One of the most interesting pieces of work shown at the recent Milan Design Week was 'The Dwelling Lab', collaboration between BMW, Flos Lighting and Kvadrat fabrics. Artists Patricia Urquiola and Guilio Ridolfo were commissioned to effectively turn a BMW 5 Series GT inside out.

The car is 'exploded' - with five giant cone-like structures growing out of the windscreen, door openings etc. The interior of the car itself has been covered using a range of existing Kadvart materials, which the designers adapted through a special padded/layering technique, for the in-car application.

Ridolfo explains: "The inside of the car is normally a restricted space. We wanted to make something more touchy inside, more warm." Of particular note are the additional elements Urquiola has designed for the interior: "We developed a little element (neck rest) for sleeping - I don't know why cars don't automatically have this. We built a system of seat-back multipockets, because I need these in a car - to store all the rubbish I take and create on long journeys!"

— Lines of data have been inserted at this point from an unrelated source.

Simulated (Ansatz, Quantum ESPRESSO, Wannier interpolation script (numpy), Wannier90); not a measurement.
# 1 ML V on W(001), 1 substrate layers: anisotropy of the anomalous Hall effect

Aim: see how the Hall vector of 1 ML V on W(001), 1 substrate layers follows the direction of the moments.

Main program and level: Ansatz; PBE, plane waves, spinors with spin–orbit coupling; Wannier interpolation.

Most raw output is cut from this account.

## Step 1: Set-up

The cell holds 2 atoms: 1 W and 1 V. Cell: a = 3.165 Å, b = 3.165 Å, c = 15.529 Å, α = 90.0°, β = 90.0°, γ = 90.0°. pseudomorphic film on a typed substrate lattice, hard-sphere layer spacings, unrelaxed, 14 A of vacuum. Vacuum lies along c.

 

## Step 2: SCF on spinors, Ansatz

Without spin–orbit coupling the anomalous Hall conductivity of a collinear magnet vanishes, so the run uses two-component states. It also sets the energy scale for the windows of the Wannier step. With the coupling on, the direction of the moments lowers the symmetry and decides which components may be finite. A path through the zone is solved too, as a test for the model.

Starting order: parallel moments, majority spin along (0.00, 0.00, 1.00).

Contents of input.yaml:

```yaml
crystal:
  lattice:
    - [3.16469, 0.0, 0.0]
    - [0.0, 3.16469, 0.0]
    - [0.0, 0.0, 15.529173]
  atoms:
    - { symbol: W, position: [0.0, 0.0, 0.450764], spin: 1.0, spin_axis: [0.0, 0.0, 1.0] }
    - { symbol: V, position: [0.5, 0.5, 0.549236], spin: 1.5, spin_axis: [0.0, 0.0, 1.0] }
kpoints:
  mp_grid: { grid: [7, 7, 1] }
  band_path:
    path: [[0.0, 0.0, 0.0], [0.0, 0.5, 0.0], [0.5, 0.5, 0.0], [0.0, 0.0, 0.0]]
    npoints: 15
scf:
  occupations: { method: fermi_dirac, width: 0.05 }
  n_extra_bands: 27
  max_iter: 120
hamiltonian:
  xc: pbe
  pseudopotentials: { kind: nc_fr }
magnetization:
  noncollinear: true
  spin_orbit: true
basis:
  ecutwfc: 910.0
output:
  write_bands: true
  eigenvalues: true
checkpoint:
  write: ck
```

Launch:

The overall effect is to create a soft, calm, monochromatic interior - an inviting place to curl up and spend time. Outside of the 5 Series interior itself, the inner surfaces of the cone structures are adorned with articles that the designers found in their own cars, or typically carry with them on journeys.

The project - which came about after a chance meeting between BMW's Adrian Van Hooydonk and Kvadrat CEO Anders Byriel - is an interesting installation in its own right, creating an object which feels part architecture, part furniture and part sculpture. Viewed from one perspective, it is an interesting commentary on the changing role and importance of the automotive interior.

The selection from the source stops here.